Re^2: How to determine if an array contains an undef value?
by thanos1983 (Parson) on Jan 04, 2015 at 22:31 UTC

    Hello Anonymous Monk,

    Thank you for your input, this is an interesting observation.

    Seeking for Perl wisdom...on the process of learning...not there...yet!

      That observation might be extended to say ... “be careful of simple-tests for ‘falseness,’ if there are several different kinds of ‘falseness’ that you actually need to distinguish.”   Explicitly test for things using exists(), defined(), and so on.   Actually, I customarily test explicitly for every explicit that I expect to see, and cause the program to die() if it falls through all of the cases.   Tests for the “falseness” of the return-value are used in my code only when the value is 1 or 0.   The program catches a lot of its own bugs this way ... especially a concern in a typeless language like Perl.

        Tests for the “falseness” of the return-value are used in my code only when the value is 1 or 0.
        I more or less agree with the rest of what you are saying, but I do not agree with that. It is perfectly legitimate, Perlish and idiomatic to evaluate an array in scalar/boolean context to figure out if it is empty. The scalar return value may be 0 (the array is empty) or 1, 2, 3, ..., any positive integer other than 0 (the array is not empty). For example:
        while (@array) { my $val = shift @array; # do something with $val }
        or possibly:
        while (my $val = shift @array) { # ... }
        or:
        if (length $string) { # ... }
        (but not if ($string), because that might not give the expected result with the string "0"). Or you could have a sub return undef (false) if it did not succeed, or a hash or array reference (something that is always true), or even a simple array or hash, if it did succeed.

        Similarly, if you open a file with this idiomatic syntax:

        open my $fh, "<", $file or die "failed to open $file $!";
        you're not testing for 0 or 1, and yet it works perfectly and is considered to be a best practice.

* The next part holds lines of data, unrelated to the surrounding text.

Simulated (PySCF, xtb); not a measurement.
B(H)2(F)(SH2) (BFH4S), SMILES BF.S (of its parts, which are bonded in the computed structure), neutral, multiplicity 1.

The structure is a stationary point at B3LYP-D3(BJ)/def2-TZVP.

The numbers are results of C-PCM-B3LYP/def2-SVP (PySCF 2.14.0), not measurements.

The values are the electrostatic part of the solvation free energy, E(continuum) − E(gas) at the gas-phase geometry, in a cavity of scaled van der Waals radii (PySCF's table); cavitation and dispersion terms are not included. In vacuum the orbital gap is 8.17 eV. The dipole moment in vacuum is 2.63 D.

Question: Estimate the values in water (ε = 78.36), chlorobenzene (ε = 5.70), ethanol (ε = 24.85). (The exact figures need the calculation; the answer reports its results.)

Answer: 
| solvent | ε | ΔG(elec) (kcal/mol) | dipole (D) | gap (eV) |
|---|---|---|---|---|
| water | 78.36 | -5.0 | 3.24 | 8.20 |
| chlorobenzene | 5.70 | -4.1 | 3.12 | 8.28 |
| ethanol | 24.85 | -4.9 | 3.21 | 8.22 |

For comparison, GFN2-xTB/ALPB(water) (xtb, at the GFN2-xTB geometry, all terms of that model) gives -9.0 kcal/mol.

        Of course, you've gotta know what you're doing and should probably try not to be too clever. I once got bitten by something like this:

        $error_count++ and next if some_condition();
        which did not work correctly the first time through the loop, because $error_count was 0 (or undef, whatever it was, I don't remember, it happened some years ago). While:
        ++$error_count and next if some_condition();
        would have worked fine, I was probably trying at the time to be a little bit too clever (and too concise).

        Limiting boolean tests to only 0 and 1 values is taking off a lot of Perl's expressive power.